Round two with Nate Bychinski, exec chef of Mateo
This is part two of my interview with Nate Bychinski, exec chef of Mateo; part one of my interview with Bychinski ran yesterday.
Most memorable meal you've ever had in Denver: Although it wasn't a traditional meal, last year's Denver Burger Battle at Sports Authority Field was a really memorable time for me and our staff. It was a very unique experience that we were thankful to be involved in, plus it was all for a great cause.
Five favorite Denver/Boulder restaurants: The Kitchen, Oak at Fourteenth, Colt & Gray, Masterpiece Delicatessen and Sugarbeet. These restaurants all offer inspiring dishes in a great atmosphere with excellent service.
If you could change one thing about the Denver dining scene, what would it be? I don't think I would change much. I think the city is headed in the right direction, and I wish I could dine there more often.
Which chef has most inspired you? Thomas Keller. He's highlighted the farm-to-table movement as a staple in his restaurants, and his food is always inspirational, plus his standards are high and he continues to raise the bar when it comes to creativity. He's definitely someone to look up to in this industry; he set the standard.

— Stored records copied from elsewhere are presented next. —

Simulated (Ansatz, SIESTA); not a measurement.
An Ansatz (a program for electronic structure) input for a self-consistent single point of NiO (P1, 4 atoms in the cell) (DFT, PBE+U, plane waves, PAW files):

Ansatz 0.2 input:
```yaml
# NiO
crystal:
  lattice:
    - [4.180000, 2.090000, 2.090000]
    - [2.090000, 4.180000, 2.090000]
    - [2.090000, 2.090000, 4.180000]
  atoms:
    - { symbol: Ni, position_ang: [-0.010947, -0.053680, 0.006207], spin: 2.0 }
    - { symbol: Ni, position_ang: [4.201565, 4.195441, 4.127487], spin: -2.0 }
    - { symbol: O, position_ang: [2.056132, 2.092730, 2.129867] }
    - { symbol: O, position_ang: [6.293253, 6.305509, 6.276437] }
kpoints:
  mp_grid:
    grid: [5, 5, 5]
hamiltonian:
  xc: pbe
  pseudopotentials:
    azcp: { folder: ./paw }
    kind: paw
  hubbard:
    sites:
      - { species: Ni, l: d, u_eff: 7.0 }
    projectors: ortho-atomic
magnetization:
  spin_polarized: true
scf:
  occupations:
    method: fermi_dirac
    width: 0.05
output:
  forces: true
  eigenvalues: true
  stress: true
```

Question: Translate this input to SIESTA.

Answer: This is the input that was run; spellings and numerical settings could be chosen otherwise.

You're stranded on a desert island. Which chefs would you want to have with you? Eric Ripert, Masaharu Morimoto and Rick Bayless would be a group that would never run out of good conversation or excellent food, plus I could learn so much from each one of them.
If you could cook in another chef's kitchen, whose would it be? Thomas Keller's at the French Laundry. Cleanliness and organization are things that I'm very serious about, and Thomas Keller's kitchen is the best in the business. He also grows much of their produce in his own restaurant garden, which is something I aspire to doing someday.
Describe the biggest challenges facing today's chefs: The work ethic -- or lack of it -- among many of today's culinary graduates. It's rare to find applicants with a good, solid work ethic who are willing to put in the time to learn their craft. There are definitely great cooks and chefs out there, but I do think that many graduates of culinary programs are unprepared for the hard work and long hours that come with being in the restaurant industry.
What piece of advice would you give to a young chef? Work hard, listen to your mentors, never give up, and never stop trying to evolve as a chef.
Biggest mistake a chef can make on the line: The biggest mistake a chef can make is not communicating. Things can go south very quickly when the line isn't communicating.
Craziest night in the kitchen: My craziest night was as a young chef working the entree station for the first time at Solera, a restaurant in Minneapolis. It was a great kitchen that was always rocking and putting out phenomenal dishes, and I learned a lot there. But, yeah, it was crazy.
Greatest accomplishment as a chef: Sticking with my craft, getting the head-chef job at Mateo, and all of the nonprofit events I've done outside the restaurant, which allows me to work with other chefs. That always makes me feel really good. An accomplishment that I aspire to someday is the James Beard Award.
What skills and attributes do you look for when hiring kitchen staff? A willingness and desire to learn, the ability to take direction, a positive attitude, and, most of all, a passion for cooking.
If you had the opportunity to open your own restaurant with no budget constraints, what kind of restaurant would you open? Comfort food done with a refined approach. I'd love to have a place in the country with an on-site farm.